This Major Canadian City Just Banned Pit Bulls and Now People Are Fighting Back
Pit bulls often get a bad rap when it comes to being deemed overly aggressive and violent. Now, a major Canadian city has decided to ban them and citizens in the city, even the Society for the Prevention of Cruelty to Animals (SPCA), are stepping in to stop what they call discrimination against the animal and their owners.
On Tuesday, the city council in Montreal passed a bylaw by a vote of 37-23 that is “intended to phase out pit-bull-type dogs on city territory by prohibiting their acquisition and requiring current owners to apply for a special permit before December 31, 2016 to keep such dogs,” according to the Montreal Gazette.
The Gazette said the breeds included in the bylaw are “American Staffordshire terriers, Staffordshire bull terriers and American pit bull terriers, as well as any mixed breed dogs that have a part of those breeds and dogs with similar physical characteristics.”
But after the measure passed the city council, the Montreal SPCA filed a lawsuit against the city in Quebec Superior Court saying provisions in the bill are illegal and unconstitutional.

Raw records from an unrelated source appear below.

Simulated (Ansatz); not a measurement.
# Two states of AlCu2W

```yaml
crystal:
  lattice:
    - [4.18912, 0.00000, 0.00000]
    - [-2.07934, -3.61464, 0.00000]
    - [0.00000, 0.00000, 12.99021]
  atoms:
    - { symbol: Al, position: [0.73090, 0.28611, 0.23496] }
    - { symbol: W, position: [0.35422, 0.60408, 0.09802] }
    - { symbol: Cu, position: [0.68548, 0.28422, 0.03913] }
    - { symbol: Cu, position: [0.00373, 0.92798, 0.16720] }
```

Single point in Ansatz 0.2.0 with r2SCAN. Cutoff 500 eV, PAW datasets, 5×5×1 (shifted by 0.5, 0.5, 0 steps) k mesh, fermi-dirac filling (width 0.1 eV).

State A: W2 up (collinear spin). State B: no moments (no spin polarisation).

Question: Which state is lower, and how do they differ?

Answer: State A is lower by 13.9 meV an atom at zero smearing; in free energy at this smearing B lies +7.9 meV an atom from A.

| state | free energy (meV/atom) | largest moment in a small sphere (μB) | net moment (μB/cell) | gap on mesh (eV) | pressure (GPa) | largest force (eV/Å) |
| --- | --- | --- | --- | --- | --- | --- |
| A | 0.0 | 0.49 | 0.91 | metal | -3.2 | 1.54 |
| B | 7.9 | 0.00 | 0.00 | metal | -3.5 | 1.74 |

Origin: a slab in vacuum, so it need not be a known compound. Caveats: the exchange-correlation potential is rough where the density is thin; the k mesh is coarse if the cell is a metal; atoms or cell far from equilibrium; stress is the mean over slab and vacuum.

“The provisions are discriminatory in that they create additional and punitive obligations for owners or guardians of pit-bull-type dogs whereas this category also includes dogs that are not dangerous,” said Alanna Devine, director of animal advocacy for the Montreal SPCA.
“The argument is that there are serious legal issues with the bylaw, there is serious prejudice (and) harm that will occur and that it’s irreparable,” Devine added.
Many fear the bylaw could lead to the unnecessary euthanasia of hundreds or even thousands of dogs.
— Alex Harris (@AlexHarrisJDMBA) September 27, 2016
According to the Gazette, the group’s lawsuit claims the bylaw does not clearly define the pit-bull-type dogs and therefore the SPCA, which provides contractual animal shelter services with nearly half of the city’s boroughs, doesn’t know which dogs fall into the category. Hence, the group may not be able to fulfill its duties.
The SPCA also notes the bylaw “fails to provide a means to allow the SPCA or a citizen to contest if the city designates a dog as a pit-bull-type dog,” according to the Gazette.
A hearing on whether to delay the bylaw going into effect was rescheduled for next Monday, October 3, the same day the law is scheduled to be implemented.